Dead letters are a feature, not a failure

I've worked on systems that swallowed failures whole. Job would fail, get retried, fail again, and somewhere around retry number forty the queue processor would quietly stop complaining and move on — or it wouldn't, and you'd come back on Monday to find a queue depth in the millions and a team meeting nobody wanted to have. Both outcomes were presented as normal. "Eventual consistency," one team called it. What they meant was "we don't know where the bodies are."

Astra does it differently. When a task exhausts its retry budget, it goes to dead_letter status — explicitly, permanently, and visibly. That's not a failure mode. That's the system being honest.

The lie retrying forever tells¶

Most distributed systems have two unofficial failure modes: retry until it works, or drop it and pretend it never happened. The first one masquerades as resilience. The second one masquerades as fire-and-forget.

Both are lies. Retrying forever isn't resilience — it's denial. You're asserting, with each retry, that this task will eventually succeed, even as you accumulate zero evidence for that belief. At some point the thing failing is not experiencing a transient error. It's hitting a permanent condition: malformed input, a downstream service that no longer exists, a permission that was revoked, a schema that changed. No amount of waiting turns a structural failure into a transient one.

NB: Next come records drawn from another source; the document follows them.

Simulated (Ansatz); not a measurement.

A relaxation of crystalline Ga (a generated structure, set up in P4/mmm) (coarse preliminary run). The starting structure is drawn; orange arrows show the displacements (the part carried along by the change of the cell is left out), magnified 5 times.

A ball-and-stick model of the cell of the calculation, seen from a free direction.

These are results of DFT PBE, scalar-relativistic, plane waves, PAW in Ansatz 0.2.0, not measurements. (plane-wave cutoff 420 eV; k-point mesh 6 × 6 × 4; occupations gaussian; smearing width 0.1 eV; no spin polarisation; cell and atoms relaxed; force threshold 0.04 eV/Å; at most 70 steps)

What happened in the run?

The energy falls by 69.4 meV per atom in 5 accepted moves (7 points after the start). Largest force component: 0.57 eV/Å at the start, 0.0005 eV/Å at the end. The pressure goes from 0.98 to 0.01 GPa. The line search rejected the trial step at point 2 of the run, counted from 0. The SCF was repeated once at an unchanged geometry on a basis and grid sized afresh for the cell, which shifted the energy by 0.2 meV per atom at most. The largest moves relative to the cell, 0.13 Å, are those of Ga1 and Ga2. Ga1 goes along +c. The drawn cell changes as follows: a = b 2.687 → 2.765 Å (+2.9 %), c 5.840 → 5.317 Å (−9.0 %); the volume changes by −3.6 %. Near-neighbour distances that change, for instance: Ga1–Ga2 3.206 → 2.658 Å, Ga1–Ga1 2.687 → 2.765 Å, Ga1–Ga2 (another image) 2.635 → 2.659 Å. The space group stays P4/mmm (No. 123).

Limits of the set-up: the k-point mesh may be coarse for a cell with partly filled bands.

Dropping it silently is worse. At least infinite retry tells you something is stuck. Silent drop tells you nothing. You ship code, watch your success metrics, and wonder why customer data keeps going missing. The failure happened — you just don't have a record of it.

What Astra does instead¶

Every task in Astra has a per-message retry count. The scheduler tracks how many times a given message has been delivered without successful acknowledgment. When that count exceeds the budget, the task doesn't retry — it transitions to dead_letter status and gets written to the astra:dead_letter Redis stream.

The XAck only happens on handler success. This is the critical part. A handler that panics, returns an error, or times out does not acknowledge the message. Redis Streams' XAUTOCLAIM picks it back up for reassignment. If a worker dies mid-execution — process crash, OOM, someone tripping on a power cable — the message stays in the pending entries list until the claim timeout expires, then gets claimed again. The at-least-once guarantee is enforced by the stream mechanics, not by optimistic hoping.

When the retry budget is exhausted, the task doesn't just get marked and forgotten. The astra:dead_letter stream exists specifically for two things: alerting and repair. A subscriber to that stream can notify on-call, write to a dashboard, trigger a human review workflow, or feed the dead letter back into the live queue once the underlying problem is fixed. The dead letter is data. It tells you what broke, how many times, and approximately when.

Why explicit dead-letter status matters¶

There's a design instinct that says: only surface failures that need immediate action. Hide the rest. Keep the dashboard green. This instinct feels like product polish and is actually just delayed pain.

When I introduced explicit dead_letter status in Astra's task model, the temptation was to call it something softer. "Exhausted." "Parked." Something that didn't make it sound like the task had failed irrecoverably. I kept dead_letter because the word is accurate. The task is dead. It's in a letter box. Someone needs to read it.

Naming it correctly changes how you operate it. "Dead letter" implies a queue, a reader, an action. "Eventually consistent" implies waiting. One of those produces engineers who fix root causes; the other produces engineers who shrug and say it'll probably sort itself out.

The comparison that stings¶

I've seen message queue setups where the retry policy was effectively infinite, implemented as an exponential backoff with a max delay of twenty-four hours and no max attempt count. The team defended it because "eventually the downstream service comes back up." Which is true, sometimes. But some of those messages were malformed on day one. They'll be retrying in a queue somewhere, slowly, for as long as the service runs — contributing zero value while consuming scheduler cycles and queue capacity.

I've also seen the other extreme: a task runner that silently discarded jobs after three failures, with no logging beyond the initial error. The system looked healthy. The queue was clear. We discovered the problem six weeks later when someone noticed the derived data it was supposed to generate had been stale for a month and a half. No alerts. No dead-letter stream. No trace.

Neither of those systems was honest. They were just misconfigured in opposite directions.

The operational posture this enables¶

Having an explicit dead-letter stream means you can answer questions you couldn't answer before:

What percentage of tasks are exhausting their retry budget in a given hour?
Is the dead-letter rate spiking after a deploy? (Probably a schema change.)
Which task types are dying at the highest rate? (Probably a leaky abstraction downstream.)
Can I replay these dead letters after the fix ships?

That last one matters more than it sounds. If your dead letters are gone — either because you swallowed the error or because your system had no concept of permanent failure — you've lost the work. If they're in a stream, you can fix the root cause, write a replay consumer, and recover. The dead letter is a checkpoint, not a tombstone.

Designing for task exhaustion isn't pessimism. It's acknowledging that some tasks will fail for reasons outside your control, that you want a record when they do, and that "we'll know about it when the data goes missing" is not a monitoring strategy.

The honest system admits what it doesn't know. The dead-letter queue is where it puts those admissions.